ORDERED, that plaintiff's motion is GRANTED to the extent that it seeks a finding of liability against defendant pursuant Labor Law §240(1); and it is further

ORDERED, that plaintiff's motion is GRANTED to the extent that it seeks a finding striking the affirmative defense that the claim is barred by Section 11 of the Workers' Compensation Law based on a theory that the plaintiff's employer is an "alter ego" of the defendant; and it is further

ORDERED, that defendant's motion is DENIED to the extent that it seeks to dismiss the Labor Law §240(1) cause of action and to the extent that it seeks a dismissal of the action based on Section 11 of the Workers' Compensation Law; and it is further

ORDERED, that defendant's motion is GRANTED to the extent that it seeks a dismissal of the Labor Law §§ 200 and 241(6) and common law negligence causes of action; SO ORDERED.

/s/_________

Hon. Frank A. Sedita, Jr., J.S.C. GRANTED: July 22, 2019

MOTION

Erie County Court Building 50 Delaware Avenue Buffalo, New York 14202 June 3, 2019 Before: HONORABLE FRANK A. SEDITA, III. Supreme Court Justice

Appearances:

MARC C. PANEPINTO, ESQ.
Appearing for the Plaintiff JAMES A. NAVAGH, ESQ.
Appearing for the Defendant ASHLEY OVERHOLT, NYACR, NYRCR
Senior Court Reporter

(Proceedings commenced at 1:59 p.m.)

THE CLERK: This is the matter of Healy versus EST Downtown LLC, Index number 805232/2017. Counselors, please state your appearance for the record.

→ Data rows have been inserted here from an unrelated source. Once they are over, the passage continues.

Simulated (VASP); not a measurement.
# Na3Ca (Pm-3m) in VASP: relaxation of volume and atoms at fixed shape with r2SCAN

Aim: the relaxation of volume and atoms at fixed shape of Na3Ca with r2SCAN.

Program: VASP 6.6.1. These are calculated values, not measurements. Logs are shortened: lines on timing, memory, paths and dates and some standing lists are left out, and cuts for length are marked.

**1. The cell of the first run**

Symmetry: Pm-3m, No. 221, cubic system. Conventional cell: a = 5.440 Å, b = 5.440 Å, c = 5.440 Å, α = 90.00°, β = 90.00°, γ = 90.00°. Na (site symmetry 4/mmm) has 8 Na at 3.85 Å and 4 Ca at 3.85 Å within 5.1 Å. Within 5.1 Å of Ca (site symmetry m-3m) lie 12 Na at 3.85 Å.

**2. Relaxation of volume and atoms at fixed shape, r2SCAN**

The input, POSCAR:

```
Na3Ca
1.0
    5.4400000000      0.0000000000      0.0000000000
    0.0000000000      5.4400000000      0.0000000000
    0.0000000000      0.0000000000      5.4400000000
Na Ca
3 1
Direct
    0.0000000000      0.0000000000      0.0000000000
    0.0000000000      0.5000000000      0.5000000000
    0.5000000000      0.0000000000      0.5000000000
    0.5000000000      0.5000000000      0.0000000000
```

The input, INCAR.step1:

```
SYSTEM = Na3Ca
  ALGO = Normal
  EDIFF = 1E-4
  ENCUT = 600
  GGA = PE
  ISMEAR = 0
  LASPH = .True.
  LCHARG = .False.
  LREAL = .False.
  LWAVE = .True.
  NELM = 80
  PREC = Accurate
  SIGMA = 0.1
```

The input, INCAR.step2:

MR. PANEPINTO: Marc Panepinto, for the plaintiff, James Healy.

MR. NAVAGH: James Navagh, for the defendant.

THE COURT: Good afternoon, Counsel. You can remain seated. I'm going to put some things on the record to sort of frame the record. Then at the appropriate time, I will invite oral argument. If you wish to make oral argument, please stand and address the Court at that moment, and hopefully I can make some rulings today.

Before the Court are several summary judgment motions -- mainly defendant EST Downtown LLC's motions for summary judgment -- as to the plaintiff's claims under Labor Law 240 subdivision 1, 241 subdivision 6, and 200.

There's also plaintiff's motion for partial summary judgment with respect to his claim under Labor Law 240 subdivision 1.

And both parties have made a summary judgment motion regarding the so-called alter ego affirmative defense.

By way of background, this is a so-called scaffold law case involving a falling worker. The essential facts are as follows:

First Amherst Development Group -- First Amherst, I'll refer to them as -- is a property management and maintenance company that manages both commercial and residential properties.

First Amherst was established, approximately, 60 years ago.

In 2014, the company was owned by Benjamin Obletz, O-B-L-E-T-Z, and several Obletz family trust.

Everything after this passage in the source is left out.